Point cloud representation of crystal structure. The representation
is composed of unit cell parameters and the sets of rescaled fractional
coordinates of atoms.We note that a similar
representation was recently used to generate
new ternary hydride structures by learning their binary counterparts
with a cross-domain learning strategy.[54] Interestingly, the method generated the structures of a more complex
domain with reasonable interatomic distances by imposing constraints
in the training process. However, it differs from our work in that
it is a cross domain model: generating structures of a more complex
domain (ternary) from the structures of a less complex domain (binary).
More representations for solid-state materials are surveyed elsewhere.[55]

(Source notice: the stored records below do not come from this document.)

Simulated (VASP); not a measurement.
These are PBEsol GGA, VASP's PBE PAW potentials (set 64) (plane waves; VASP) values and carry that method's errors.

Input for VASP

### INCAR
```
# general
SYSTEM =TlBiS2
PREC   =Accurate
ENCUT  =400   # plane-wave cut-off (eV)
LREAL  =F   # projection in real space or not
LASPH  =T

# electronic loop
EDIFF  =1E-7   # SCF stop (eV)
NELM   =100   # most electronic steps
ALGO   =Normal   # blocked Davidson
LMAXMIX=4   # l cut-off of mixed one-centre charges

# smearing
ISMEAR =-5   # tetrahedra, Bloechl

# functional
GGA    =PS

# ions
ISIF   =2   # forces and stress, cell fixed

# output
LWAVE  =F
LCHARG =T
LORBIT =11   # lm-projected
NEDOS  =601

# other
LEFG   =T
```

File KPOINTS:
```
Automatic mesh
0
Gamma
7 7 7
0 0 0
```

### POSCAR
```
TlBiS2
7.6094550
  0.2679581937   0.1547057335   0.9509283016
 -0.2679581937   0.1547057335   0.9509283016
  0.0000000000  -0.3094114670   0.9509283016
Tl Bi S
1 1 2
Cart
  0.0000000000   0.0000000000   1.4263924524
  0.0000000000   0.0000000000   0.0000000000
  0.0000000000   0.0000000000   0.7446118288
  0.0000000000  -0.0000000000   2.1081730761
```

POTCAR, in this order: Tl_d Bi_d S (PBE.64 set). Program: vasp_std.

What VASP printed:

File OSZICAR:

Training Data Set and Data Preprocessing
As mentioned previously, for an application of the proposed GAN
model for crystal structure generation, we considered the ternary
Mg–Mn–O system to generate new crystal structures of
various compositions. The training set for the Mg–Mn–O
system was constructed using the elemental substitution of the ternary
compounds in the Materials Project (MP) database.[56] After removing duplicates, we retain a total of 1240 unique
structures with 112 compositions in the initial training set. We note
that this data set has the data imbalance in the composition and affine
invariance issues such as supercell, translation, and rotation. To
address them, we used data augmentation, which is a commonly used
technique in the machine-learning field to alleviate such a data imbalance
and invariance problem.[57−61] Specifically, we added the supercell structures as well as the structures
in which translational and rotational (i.e., swapping the axes of
the unit cell) operations are applied until these augmentations yield
1000 structures for each composition. Since the original training
data set includes 112 Mg–Mn–O compositions, a total
of 112 000 Mg–Mn–O structures were used for the
training of the current generative model. In addition, for the robust
training of the classifier, when the training data was put in the
models, atomic permutation operations were randomly applied to training
data. Information for the V–O data set is described in Section S6 in the Supporting Information, SI. The learning curve of the composition-conditioned
crystal GAN and the effects of data augmentation for addressing symmetry
invariance are described in Sections S3 and S7 in the SI, respectively. Compared to a model without data augmentation,
the analyses in Figure S11 show that data
augmentation clearly improves the model’s ability to recognize
the same materials represented in different input features (translated,
rotated, or supercell repeated) as identical.
Composition-Conditioned
Crystal GAN
Our GAN model consists of three network components:
a generator,
a critic, and a classifier as shown in Figure . The generator takes the random Gaussian
noise vector (Z) and one-hot encoded composition
vector (Cgen) as the input to generate
new 2D-representations. The one-hot encoded composition vector is
used as a condition to generate materials with target composition.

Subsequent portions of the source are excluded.